Trying to decipher the myriad plot twists of Safe is a lot like attempting to eat your own head: You won’t be able to do it, and passersby will point and laugh if you try. The new movie is the latest entry into the Jason-Statham-attacking-everything-that-moves subgenre. But unlike most of the other brainless fare to which the actor has lent his considerable thew, this film seems hell-bent on pummeling the audience with confusion.

The premise of Safe is, on its surface, straight and clean: Statham stars as Luke Wright, an ex-NYPD superstar who, on a whim, rescues a precocious 12-year-old Chinese girl he’s never met before. Since the child is being chased by Russian mobsters, Triad gangsters, and crooked cops through the mean streets of Brooklyn, Wright’s act of spontaneous altruism commences a citywide mad-dash of headshots and roundhouse kicks. The stage appears set for a by-the-numbers, harmless thriller in which we get to sit back and watch Jason Statham kick the shit out of nameless, unsympathetic henchmen.

If only writer-director Boaz Yakin had been content to stick with the formula. Instead, the film devolves into a needlessly complicated and bizarrely recounted story that ties together organized crime, New York politics, the War on Terror, human trafficking, and covert extrajudicial hit-jobs into one long stretch of garbled dialogue. By the time the credits roll, it’s exceedingly difficult to remember who blackmailed whom, which criminals were in bed with which government officials, and who exacted revenge upon whom. What it all boils down to is that greedy CIA agents control everything in New York City, from the elite police squads to the mayor’s mansion.

Out of his bungled script, Boaz Yakin did manage to set one new standard: He created the shallowest, sloppiest, most incoherent critique of American power that has ever emerged from Statham-based cinema. The final product looks something like what you’d get if you merged The Trials of Henry Kissinger with Tony Scott’s Domino.

When Safe sticks to its guilty-pleasure elements, it hits its mark. The movie is partially redeemed by the inventively staged bloodletting, which frames frenzied gunplay with slick camerawork. But that momentum is mostly dampened by the film’s insistence that Jason Statham has to wage a crusade against all that is wrong with the American intelligence community. The second half of the movie never reaches its full potential for rowdy, visceral fun because many of the supporting characters are too busy muttering about the details of a vast, boring crackpot conspiracy.

Safe follows in the tradition of other, more enjoyable B-movies that stick it to The Man and the jingoistic right. For instance, Die Hard 2 shows John McClane taking out a squad of ex-special forces trying to reinstall a Latin American dictator. Shoot ‘Em Up, for all its gun and carrot violence, actually has a message about the importance of gun control legislation. The Rock doubles as commentary on the unintended consequences of illegal black ops missions conducted by the United States. RoboCop was a not-too-subtle dig at the Reagan era and corporate domination.
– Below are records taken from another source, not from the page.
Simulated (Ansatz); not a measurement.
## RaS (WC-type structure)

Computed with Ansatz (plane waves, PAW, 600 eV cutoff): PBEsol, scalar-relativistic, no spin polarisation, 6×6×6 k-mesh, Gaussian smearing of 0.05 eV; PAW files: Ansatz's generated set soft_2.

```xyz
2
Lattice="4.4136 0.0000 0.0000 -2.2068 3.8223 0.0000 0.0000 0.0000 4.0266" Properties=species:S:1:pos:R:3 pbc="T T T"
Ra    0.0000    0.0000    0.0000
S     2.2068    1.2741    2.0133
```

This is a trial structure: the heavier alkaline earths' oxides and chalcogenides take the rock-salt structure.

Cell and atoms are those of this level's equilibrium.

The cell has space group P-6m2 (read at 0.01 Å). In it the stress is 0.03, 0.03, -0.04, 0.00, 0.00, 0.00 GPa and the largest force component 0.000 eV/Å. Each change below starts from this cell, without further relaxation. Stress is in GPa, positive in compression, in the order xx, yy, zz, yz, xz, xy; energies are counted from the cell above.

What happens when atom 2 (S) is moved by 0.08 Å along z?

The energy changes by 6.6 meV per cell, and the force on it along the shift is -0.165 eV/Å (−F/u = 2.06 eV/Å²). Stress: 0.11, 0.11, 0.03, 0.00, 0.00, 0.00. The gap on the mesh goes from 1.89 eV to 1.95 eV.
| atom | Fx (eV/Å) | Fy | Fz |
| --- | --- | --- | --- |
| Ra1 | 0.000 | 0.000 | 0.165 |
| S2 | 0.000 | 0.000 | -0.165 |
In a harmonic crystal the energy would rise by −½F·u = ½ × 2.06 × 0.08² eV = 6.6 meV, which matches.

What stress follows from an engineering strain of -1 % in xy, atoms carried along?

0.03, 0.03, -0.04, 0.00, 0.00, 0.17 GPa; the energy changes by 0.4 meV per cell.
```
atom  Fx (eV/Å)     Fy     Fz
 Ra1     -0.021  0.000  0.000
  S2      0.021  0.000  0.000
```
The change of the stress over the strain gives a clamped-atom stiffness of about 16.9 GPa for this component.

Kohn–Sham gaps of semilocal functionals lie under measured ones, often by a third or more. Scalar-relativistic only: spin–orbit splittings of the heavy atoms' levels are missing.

But those films approached their politics with a satirical playfulness or earnestness that strengthened the narrative and action. Safe becomes a nonsensical drag when the characters start sermonizing.

And there’s plenty of sermonizing.

Safe gets a wide release on Friday, April 27. The film is rated R for strong violence throughout and some language. Click here for local showtimes and tickets.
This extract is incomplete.